Give Us This Day

Give us this day our daily bread. ~ Matthew 6:11, ESV

Last Sunday, my church continued it’s series on the Lord’s prayer, using N.T. Wright’s book on the topic. This week’s sermon focused on the phrase “Give us this day our daily bread,” examining the text from a variety of perspectives.

I enjoyed the sermon very much as a whole, but one portion in particular encouraged me. As the teaching drew to a close, Dr. Bolger outlined four ways that this phrase is significant. The first two were familiar, but at the same time, they were just what I needed to remember.

What does Jesus mean by “daily bread?” What is the significance of praying for “our daily bread?”

1. Our natural longings and desires for “bread (and all the human needs it symbolizes) are not “evil” or “wrong.”

2. It is right to pray honestly for our specific needs, not just general requests. We pray to “our Father.” Our prayers should not only be for “spiritual” things.

Bolger reminded the congregation that our loving Father knows all of our deepest desires and longings. He said that it is appropriate and right to pray and ask Him to “satisfy our desires for love, for marriage, for children, for success, for comfort, for fulfillment, for peace, for (whatever we desire), in (His) way and in (His) time.”

I thought of the many areas of my life where I already have my “daily bread.” I have a comfortable home, food on the table, a loving community. And I thought of the areas where I still am hungry. My family is still renting in town, though we have been trying to buy in the country for several years. I’m still single, though I have been praying for marriage for a long time. I still go through times where I struggle with worry and anxiety, though I’ve prayed for God to help me walk in an attitude of peace.

As I listened to the teaching, it was comforting to remember that we have a Father who sees these longings. It’s encouraging to remember that His Son taught us to pray for Him to meet these needs.

It’s not that we treat our Father like a genie, expecting Him to give us what we want. We begin the prayer to our Father in heaven with praise — “hallowed be Your name” — recognizing His glory and the honor He is due. And then, we pray for His will — “Your kingdom come, Your will be done on earth as it is in heaven.”

It is only in this context — recognition of our Father’s glory and desire for His will above all — that we can pray for our daily bread. We can trust that He will answer our prayers, though perhaps not always in the way we expect.

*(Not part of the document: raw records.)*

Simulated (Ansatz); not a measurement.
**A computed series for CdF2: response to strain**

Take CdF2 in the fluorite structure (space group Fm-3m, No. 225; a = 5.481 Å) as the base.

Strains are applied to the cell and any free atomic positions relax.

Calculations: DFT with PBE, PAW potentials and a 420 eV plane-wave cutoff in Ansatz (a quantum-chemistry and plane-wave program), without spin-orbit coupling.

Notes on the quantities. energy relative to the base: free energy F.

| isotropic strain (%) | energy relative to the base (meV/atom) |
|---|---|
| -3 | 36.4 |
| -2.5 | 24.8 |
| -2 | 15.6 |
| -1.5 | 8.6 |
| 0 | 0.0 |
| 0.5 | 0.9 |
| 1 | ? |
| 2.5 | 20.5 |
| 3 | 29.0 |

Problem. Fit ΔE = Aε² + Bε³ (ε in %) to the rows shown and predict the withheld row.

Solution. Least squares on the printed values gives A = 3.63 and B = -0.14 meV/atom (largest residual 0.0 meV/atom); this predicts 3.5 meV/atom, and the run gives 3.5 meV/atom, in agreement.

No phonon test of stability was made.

And at the same time, we remember that our Father has already answered our prayer for “bread” in the gift of His Son. We celebrate this gift, every time we eat the bread and drink the cup.

The Eucharist is both the highest form of prayer and the answer to our prayer. In receiving this symbolic feast we say “thank you.” In receiving this symbolic feast, our deepest needs are touched as we taste the goodness of God’s kingdom. (Bolger)

We will never have our hunger completely filled until the return of our King. But until He comes, we can trust in the providence of our Father.